Do you need permission?

Rummaging through some old files, I ran across a report on one of these high-level conferences where outstanding CEOs and others share the secrets of their success. You know the ones I mean — big-name motivational speakers and big-time fees to attend. This one was held in 2001. One of the topics discussed, according to this report, was the "permission statement" — some kind of guide...

By Richard L. Dunn, Chief Editor July 8, 2004

Rummaging through some old files, I ran across a report on one of these high-level conferences where outstanding CEOs and others share the secrets of their success. You know the ones I mean — big-name motivational speakers and big-time fees to attend. This one was held in 2001.

One of the topics discussed, according to this report, was the “permission statement” — some kind of guideline that says it’s okay for employees to make decisions and take action on their own.

I like the sounds of this, I thought. I like the idea of a policy that encourages initiative and says you’re allowed to take a risk once in awhile.

I was also fascinated by the story one CEO told of an employee who started a whole new business involving nearly 400 employees and much begged and borrowed equipment before the CEO knew anything about it. Of course, the story carries a different moral now than it did in 2001, because the CEO was Jeff Skilling, and the company was Enron. Over the next couple of years, it would become evident that Enron was full of people running businesses without permission, much to the detriment of Enron and its employees and stockholders.

Therein, I think, lies the lesson. Any policy, whether restrictive or permissive, can run amok.

When I was in the Navy, we used to say that the primary difference between the Army and the Navy was that in the Army you couldn’t do anything unless the regulations said you could; in the Navy, you could do anything unless the regulations said you couldn’t. They probably said the same thing vice versa in the Army. In either case, the idea of some permissiveness was looked on as a good thing by the rank and file.

The tricky part of permissiveness is determining just how much oversight is needed, as the Enron experience proves. Anyone who has raised, or is raising, teenagers knows the problem.

Communication is, I think, the key. Even the boss who likes to run a hands-off operation needs to know what’s going on. And the need to keep people informed shouldn’t be equated with the need to obtain permission. Wise managers, like wise parents, should have a sense about when it’s right to let things ride and when it’s right to step in. But exercising that judgment requires knowing what’s going on. Where’s the balance? Here are some thoughts.

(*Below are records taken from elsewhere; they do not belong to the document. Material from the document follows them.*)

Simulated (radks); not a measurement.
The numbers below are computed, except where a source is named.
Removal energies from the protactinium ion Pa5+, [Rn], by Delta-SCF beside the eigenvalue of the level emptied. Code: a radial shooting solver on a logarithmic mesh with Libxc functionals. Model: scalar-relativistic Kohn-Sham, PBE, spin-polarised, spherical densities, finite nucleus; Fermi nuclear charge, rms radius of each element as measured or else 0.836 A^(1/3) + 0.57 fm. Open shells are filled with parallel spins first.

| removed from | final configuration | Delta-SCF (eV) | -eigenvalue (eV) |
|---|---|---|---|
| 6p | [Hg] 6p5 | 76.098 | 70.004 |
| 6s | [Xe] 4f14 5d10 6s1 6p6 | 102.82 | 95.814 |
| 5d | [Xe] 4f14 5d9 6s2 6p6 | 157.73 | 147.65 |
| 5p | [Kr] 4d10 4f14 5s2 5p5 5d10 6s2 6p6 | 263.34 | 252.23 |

You know you’re being too restrictive when:

Suggestions, proposals, and new ideas are seldom brought to your attention

Trivial matters are consistently brought to you for approval

Your workers seldom, if ever, disagree with you.

You know you’re being too permissive when:

A large expense or saving that you knew nothing about shows up in your financial report

There’s a change in performance levels you can’t explain

You feel like you don’t know what’s going on.